The 1st verse that you cited I Samuel 9:15 says that "Saul will save my people from the hand of the Philistines". That concept goes along with the beginning of the verse that says that Samuel is to appoint him as a "prince" over my people.

In the beginning, as in I Samuel 13 (kudos to @Menachem), he did defeat the Philistines and saved Israel from their oppression. Note that the concept of saving them does not imply permanently vanquishing them.

But view chapter 15, esp. verse 26 where Samuel sates very emphatically that G-d had rejected Saul from becoming king. See Malbim's commentary on this verse. Essentially, he states a few concepts:

1 - It was G-d that appointed Saul king, not the people. 2 - Because of this, he was certainly bound to listen to G-d's commandments rather than the people's demand (regarding taking the spoils from Amalek.) Thus, he should have refused the people's request instead of relenting to them. 3 - Because he rejected G-d's word while he was king, he is not fit to be the king.

Thus, the kingship was taken away from Saul and given to "a friend who is better than you" (See verse 28.)

Granted, that Saul could have saved Israel from the Philistines as a "citizen" without being king. But, it's a given that the people were looking for a leader and a king to do the job. If he's no longer king, what would have been the likelihood that the people would have listened to him?

Furthermore, it seems a logical deduction, that if G-d had rejected him from being the king and G-d had appointed him, how could the people go against G-d and make him a continuing leader after the fact?

In short, kingship was a requirement to be able to save the people from the Philistines. After all, that is also what the people had initially requested from Samuel, that they wanted a king, specifically. See Chapter 8 verse 20 that implies that the people wanted one of the king's roles to be someone to fight the wars for them.

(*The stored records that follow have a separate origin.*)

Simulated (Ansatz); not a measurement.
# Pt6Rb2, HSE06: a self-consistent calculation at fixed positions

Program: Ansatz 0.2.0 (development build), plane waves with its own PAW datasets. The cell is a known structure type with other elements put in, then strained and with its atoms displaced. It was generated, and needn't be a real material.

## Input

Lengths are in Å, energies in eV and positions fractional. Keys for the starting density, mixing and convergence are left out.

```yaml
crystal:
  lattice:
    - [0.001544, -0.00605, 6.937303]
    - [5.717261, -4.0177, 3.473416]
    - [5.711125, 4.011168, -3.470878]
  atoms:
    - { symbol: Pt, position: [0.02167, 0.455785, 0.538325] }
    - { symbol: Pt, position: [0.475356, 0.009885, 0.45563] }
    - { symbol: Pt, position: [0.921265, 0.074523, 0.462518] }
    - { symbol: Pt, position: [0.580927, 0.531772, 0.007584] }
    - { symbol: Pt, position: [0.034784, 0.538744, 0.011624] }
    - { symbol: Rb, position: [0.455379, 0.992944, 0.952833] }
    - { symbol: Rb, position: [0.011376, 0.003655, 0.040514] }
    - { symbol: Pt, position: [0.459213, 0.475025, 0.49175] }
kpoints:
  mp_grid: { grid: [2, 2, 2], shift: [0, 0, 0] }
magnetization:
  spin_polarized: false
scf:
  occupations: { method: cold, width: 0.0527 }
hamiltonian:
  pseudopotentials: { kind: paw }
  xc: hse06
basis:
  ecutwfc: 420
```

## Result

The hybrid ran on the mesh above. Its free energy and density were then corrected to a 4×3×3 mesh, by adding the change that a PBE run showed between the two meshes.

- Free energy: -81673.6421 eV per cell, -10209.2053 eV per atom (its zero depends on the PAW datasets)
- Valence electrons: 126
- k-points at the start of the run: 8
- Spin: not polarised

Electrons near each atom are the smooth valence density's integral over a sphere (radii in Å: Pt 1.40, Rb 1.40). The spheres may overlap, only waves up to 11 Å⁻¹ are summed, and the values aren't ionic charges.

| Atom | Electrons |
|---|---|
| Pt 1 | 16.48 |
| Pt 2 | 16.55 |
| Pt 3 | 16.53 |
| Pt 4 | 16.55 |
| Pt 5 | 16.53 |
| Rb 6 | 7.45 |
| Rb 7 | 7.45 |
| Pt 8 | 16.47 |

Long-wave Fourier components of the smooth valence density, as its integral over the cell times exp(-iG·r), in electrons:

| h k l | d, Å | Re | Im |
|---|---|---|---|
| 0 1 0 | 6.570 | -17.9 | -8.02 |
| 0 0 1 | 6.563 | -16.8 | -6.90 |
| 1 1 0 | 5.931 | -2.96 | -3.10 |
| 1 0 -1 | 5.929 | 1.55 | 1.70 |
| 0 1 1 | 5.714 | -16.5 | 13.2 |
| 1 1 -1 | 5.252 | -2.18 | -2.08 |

Note that Saul did not kill himself. He requested his war-tool carrier to kill him. (A fact that David did not excuse, BTW. See beginning of II Samuel.) The reason is that he didn't want the Philistines to make a mockery of him and claim victory by saying that they killed the king. (Technically, he still was "king" even though David had been annointed.) I don't see this action as being incompatible with the idea of saving Israel. In a sense, he did just that by saving Israel's honor. Note, incidentally, that even in his weakened state without the official kingship, his maddened mental state, and the fact that G-d was not supporting him, Saul still attempted to fight the Philistines and save Israel from their oppression.